I'm sorry. Really I am. I'd give anything to have things to say about anything that wasn't politics.
But then I read something like Kareem Rashad Sultan Khan posted by Karen Tumulty, which heavily quotes an article written by Shruti L. Mathur.
And reading that, no matter how much I'd rather write about the TV shows I'm watching or books I'm reading or ideas I have for shitty things I could be or should be writing or how people celebrate Halloween, things I enjoy a million times more than politics at this point in my life... but they just seem to fade away.
Today Colin Powell asked, "Is there something wrong with being a Muslim in this country? The answer is no. That's not America. Is there something wrong with a seven-year-old Muslim-American kid believing he or she could be president? Yet I have heard senior members of my own party drop the suggestion that he is a Muslim and might have an association with terrorists. This is not the way we should be doing it in America."
That man, pictured above, was a year younger than my baby sister. I'm a big brother by a long distance on that one, so I'm probably more amazed by that fact than I ought to be.
Looking at his face, the rabble we've seen so much at the McCain/Palin rallies, who are encouraged by the thinly veiled attacks of both Republian candidates, whose fears and ignorance are stoked by both Republican candidates, who openly and contemptuously speak their hatred and ignorance to open cameras in public places shift from being troubling but expected figures to being evil monsters, ogres who mock and aim to destroy the things that make this country great... or that should make this country great or are supposed to make this country great.
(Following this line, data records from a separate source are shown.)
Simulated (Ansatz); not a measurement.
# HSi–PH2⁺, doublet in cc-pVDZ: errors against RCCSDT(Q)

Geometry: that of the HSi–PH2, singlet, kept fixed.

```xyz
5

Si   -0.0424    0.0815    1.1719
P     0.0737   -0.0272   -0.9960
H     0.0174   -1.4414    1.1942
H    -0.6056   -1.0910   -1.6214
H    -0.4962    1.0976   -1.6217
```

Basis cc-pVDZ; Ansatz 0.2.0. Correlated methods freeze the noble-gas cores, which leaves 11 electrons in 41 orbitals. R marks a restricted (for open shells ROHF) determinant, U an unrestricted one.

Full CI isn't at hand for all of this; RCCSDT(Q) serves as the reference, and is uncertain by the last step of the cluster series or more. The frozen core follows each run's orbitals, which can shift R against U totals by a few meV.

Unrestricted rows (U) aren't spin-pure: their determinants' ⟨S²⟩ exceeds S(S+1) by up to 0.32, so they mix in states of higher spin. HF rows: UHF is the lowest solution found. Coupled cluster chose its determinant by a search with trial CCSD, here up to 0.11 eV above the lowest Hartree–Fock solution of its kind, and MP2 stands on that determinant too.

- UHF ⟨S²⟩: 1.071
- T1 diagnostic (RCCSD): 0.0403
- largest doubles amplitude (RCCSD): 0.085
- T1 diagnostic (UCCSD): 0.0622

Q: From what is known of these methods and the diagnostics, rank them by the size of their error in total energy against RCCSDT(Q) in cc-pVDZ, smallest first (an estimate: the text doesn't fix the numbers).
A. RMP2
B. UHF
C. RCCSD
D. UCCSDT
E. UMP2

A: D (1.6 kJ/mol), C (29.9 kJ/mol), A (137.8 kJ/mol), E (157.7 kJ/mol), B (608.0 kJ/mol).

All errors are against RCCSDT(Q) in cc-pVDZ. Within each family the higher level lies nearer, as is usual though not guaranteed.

And all through this, John Sidney McCain III sends out subtly encouraging messages to these people, he allows and publically defends the robocalls made by his campaign that are obviously intended to subtly - perhaps "subtly" should have been in quotation marks there - encourage the kind of hatred that this man - I have to fight the urge to type "boy" every time - gave his life in part to defend against.
If Senator McCain were seated next to me, I'm sure he would repeat his claim that he has and does repudiate such hateful actions, all in the same dismissive tone he takes every time this comes up. It's a nice trick, if done correctly you appeal to the people who believe these things should be repudiated without having to actually repudiate them.
Half-assed explanations that Sen. Obama is not an "Arab" but a "He's a decent family man and citizen." Of course, this leaves casually open the idea that "Arab" is the opposite of "decent family man and citizen".
Others have, rather kindly, assumed that in the moment he merely didn't speak correctly, but I'm not so sure of that. Leaving that open means those who aren't so sure that Obama isn't an "Arab" will still be inclined to vote against him.
Sen. McCain owes it to America, if he hopes to be our next president, or to be an honorable servant of the nation and statesman, to openly, vigorously and wholly repudiate any and all statements made by people speaking for him, with him, around him or through him that would bring disrespect to American Muslims and Arabic Americans who serve as good citizens and decent family men (and women).
Anything less is as bad as nothing at all, which seems to be what he and his campaign are counting on.